I work in oils on canvas. The garden outside my studio is a fertile source of inspiration. With blossoms, leaves, sticks and other material sourced from nature, I create palettes of line, form, and color. From there, I journey into painting, experimenting with a visual vocabulary and seeking resonance with an inner landscape. My current group of paintings, "Abandoned Gardens," incorporates a sensibility gained from making monotypes.
My investigation of the garden began in San Francisco, where I grew colorful annual plants in pots and small beds and decorated a fenced backyard in order to have subject matter for painting. With a move to the orchard and vineyard countryside of Sonoma County, I began working with a large perennial garden, at first representationally, then with a greater sense of abandonment. Paintings from the first 10 years of my garden explorations are featured in my book, "A Painter's Garden: Cultivating the Creative Life."
Monotypes are unique prints made by pressing paper against an inked plate. A second print, pulled from the same plate, is called a ghost. A print may be put through the press several times to build layers of imagery, thus a ghost may be reminiscent of its master, but have a different sensibility. Monotypes allow me the freedom to work expressively, yet incorporate my fascination with the exquisite details found in nature.
When beginning a printmaking session, I gather an array of material from my garden: petals, grasses, leaves, and seeds. I work intuitively. Sometimes a plant will extrude a pigment when it is run through the press. A stem or a seed makes a tactile depression in the paper, a gingko leaf casts a pattern of delicately ribbed lines, finer and more remarkable than drawing can simulate. I love the spontaneous line: the resilient arabesque of freshly cut grasses, the traces of bent and curling blades that have made several passes. Making monotypes is full of joy and surprises; more discoveries reside in the finished work.

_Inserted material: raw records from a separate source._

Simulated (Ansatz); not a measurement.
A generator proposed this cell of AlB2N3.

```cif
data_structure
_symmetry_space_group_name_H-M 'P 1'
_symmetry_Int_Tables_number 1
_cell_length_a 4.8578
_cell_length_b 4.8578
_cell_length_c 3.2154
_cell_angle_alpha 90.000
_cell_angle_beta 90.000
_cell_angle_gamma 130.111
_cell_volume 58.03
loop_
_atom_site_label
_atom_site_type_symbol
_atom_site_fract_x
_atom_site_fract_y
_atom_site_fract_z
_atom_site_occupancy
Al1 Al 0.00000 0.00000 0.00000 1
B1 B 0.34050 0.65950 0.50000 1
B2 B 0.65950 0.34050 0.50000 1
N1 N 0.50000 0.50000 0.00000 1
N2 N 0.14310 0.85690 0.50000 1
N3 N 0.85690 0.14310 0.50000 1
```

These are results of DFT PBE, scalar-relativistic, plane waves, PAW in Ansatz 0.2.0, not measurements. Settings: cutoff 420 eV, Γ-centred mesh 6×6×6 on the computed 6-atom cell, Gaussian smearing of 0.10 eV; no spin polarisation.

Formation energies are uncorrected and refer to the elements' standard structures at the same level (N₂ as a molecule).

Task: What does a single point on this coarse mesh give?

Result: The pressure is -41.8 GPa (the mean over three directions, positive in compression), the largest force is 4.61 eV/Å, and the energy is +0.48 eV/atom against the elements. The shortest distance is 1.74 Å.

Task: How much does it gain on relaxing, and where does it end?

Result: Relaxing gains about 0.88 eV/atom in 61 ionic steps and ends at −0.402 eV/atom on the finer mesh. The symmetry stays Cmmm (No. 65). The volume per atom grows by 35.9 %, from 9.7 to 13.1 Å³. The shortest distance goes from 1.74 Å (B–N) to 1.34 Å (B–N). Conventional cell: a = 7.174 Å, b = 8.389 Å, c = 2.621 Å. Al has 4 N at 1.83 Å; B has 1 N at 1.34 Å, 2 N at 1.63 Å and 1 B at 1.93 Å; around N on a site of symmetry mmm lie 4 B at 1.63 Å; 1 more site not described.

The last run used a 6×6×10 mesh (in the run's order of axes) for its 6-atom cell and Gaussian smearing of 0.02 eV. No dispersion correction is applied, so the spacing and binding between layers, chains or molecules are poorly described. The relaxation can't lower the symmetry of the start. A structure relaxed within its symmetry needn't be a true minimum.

Many of my monotypes have been made at Aurobora Press in San Francisco.
Paintings are like old friends. I enjoy seeing them in public and private collections. A retrospective is included here for your interest, as well as for my own desire to have easy visual reference of my past work and continue learning from it. This catalog is a sampling of paintings from groups of investigations. I've long been interested in the environments in which people move. Many of my paintings contain figures; and even in the ones that don't, I try to create a space for viewers to enter.
Swimmers, Pedestrians, Harbors, Island Songs, and Woods were completed in my San Francisco studios and inspired by urban environments, as well as by excursions away from the city. The Gardens bridge my tending to nature in the city and the country. Orchards capture five weeks of daily, passionate drawing sessions in which I witnessed and recorded the demise of an orchard up the road from my home. My work in dance stage design and interest in choreography particularly relates to the figurative Swimmers, Pedestrians and Gardens, as well as to the monotypes, which to me are dances in the making.
I take on commissions when I'm compelled by the visual and emotional terrain through which the paintings will lead.